Four Biggest Mistakes Lessors Make in the Return Compensation Section

Return compensation provisions in lease agreements are often poorly drafted. Given that these provisions generally require a multi-million dollar payment from the lessee to the lessor (or sometimes vice versa) you would think the drafting would be clear, precise and complete. Maybe it is the fact that the provisions don’t come into play for a long time. I don’t know.
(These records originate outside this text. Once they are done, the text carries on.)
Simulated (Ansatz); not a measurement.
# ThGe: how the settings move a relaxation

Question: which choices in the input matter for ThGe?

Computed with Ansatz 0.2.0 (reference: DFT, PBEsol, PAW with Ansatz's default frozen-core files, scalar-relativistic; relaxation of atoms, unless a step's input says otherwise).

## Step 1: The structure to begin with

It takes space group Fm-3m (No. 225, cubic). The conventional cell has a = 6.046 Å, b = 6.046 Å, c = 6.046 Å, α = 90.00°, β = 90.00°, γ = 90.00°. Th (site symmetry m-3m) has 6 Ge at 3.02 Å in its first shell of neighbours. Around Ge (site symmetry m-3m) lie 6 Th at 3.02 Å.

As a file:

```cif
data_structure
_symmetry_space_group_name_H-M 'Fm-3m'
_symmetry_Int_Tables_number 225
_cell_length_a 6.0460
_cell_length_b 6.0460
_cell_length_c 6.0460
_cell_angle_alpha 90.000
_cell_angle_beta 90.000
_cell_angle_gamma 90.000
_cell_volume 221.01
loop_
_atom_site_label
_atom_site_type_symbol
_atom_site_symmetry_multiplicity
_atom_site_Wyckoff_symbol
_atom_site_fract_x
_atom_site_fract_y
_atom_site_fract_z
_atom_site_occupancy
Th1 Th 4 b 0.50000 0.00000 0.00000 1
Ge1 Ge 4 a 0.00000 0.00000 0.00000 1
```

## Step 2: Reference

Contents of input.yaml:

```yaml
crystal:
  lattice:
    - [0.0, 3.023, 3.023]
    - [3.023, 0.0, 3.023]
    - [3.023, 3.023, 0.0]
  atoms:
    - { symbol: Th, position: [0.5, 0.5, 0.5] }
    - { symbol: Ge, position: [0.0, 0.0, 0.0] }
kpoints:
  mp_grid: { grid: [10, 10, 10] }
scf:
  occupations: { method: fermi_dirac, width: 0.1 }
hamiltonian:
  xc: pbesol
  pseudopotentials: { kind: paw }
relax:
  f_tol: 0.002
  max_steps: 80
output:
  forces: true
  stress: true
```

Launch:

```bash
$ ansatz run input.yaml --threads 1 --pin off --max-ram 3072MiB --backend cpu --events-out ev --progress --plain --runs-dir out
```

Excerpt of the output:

In any case here are the four biggest (and surprisingly common) mistakes lessors make when drafting and negotiating the return compensation provisions in the lease agreement:

1. Starting with the most costly mistake, the parties will often fail to adequately describe the maintenance event that triggers the start of the return compensation calculation. For example, I have seen the following in a one-way return compensation provision: “Lessee will pay Lessor US$[__] for each hour of utilization of each Engine since such Engine’s last engine shop visit.” And “engine shop visit” is nowhere defined in the lease agreement. Sometimes the drafting is a little better and “engine shop visit” will be defined as, say, a performance restoration whereby useable life has been restored–a pretty low standard. The risk for the lessor in both of these examples is obvious; a shop visit with a minimal work scope will restart the return compensation clock and the return compensation payable to the lessor will not reflect the actual maintenance status of the engine and will fall short of the maintenance credit expected by the next lessee.

The problem is the same for airframe checks and landing gear and APU overhauls, though the range of possible workscopes is smaller and the dollar amounts for the APU and landing gear are smaller. But each should be well defined, including by a reference to the manufacturer’s requirements.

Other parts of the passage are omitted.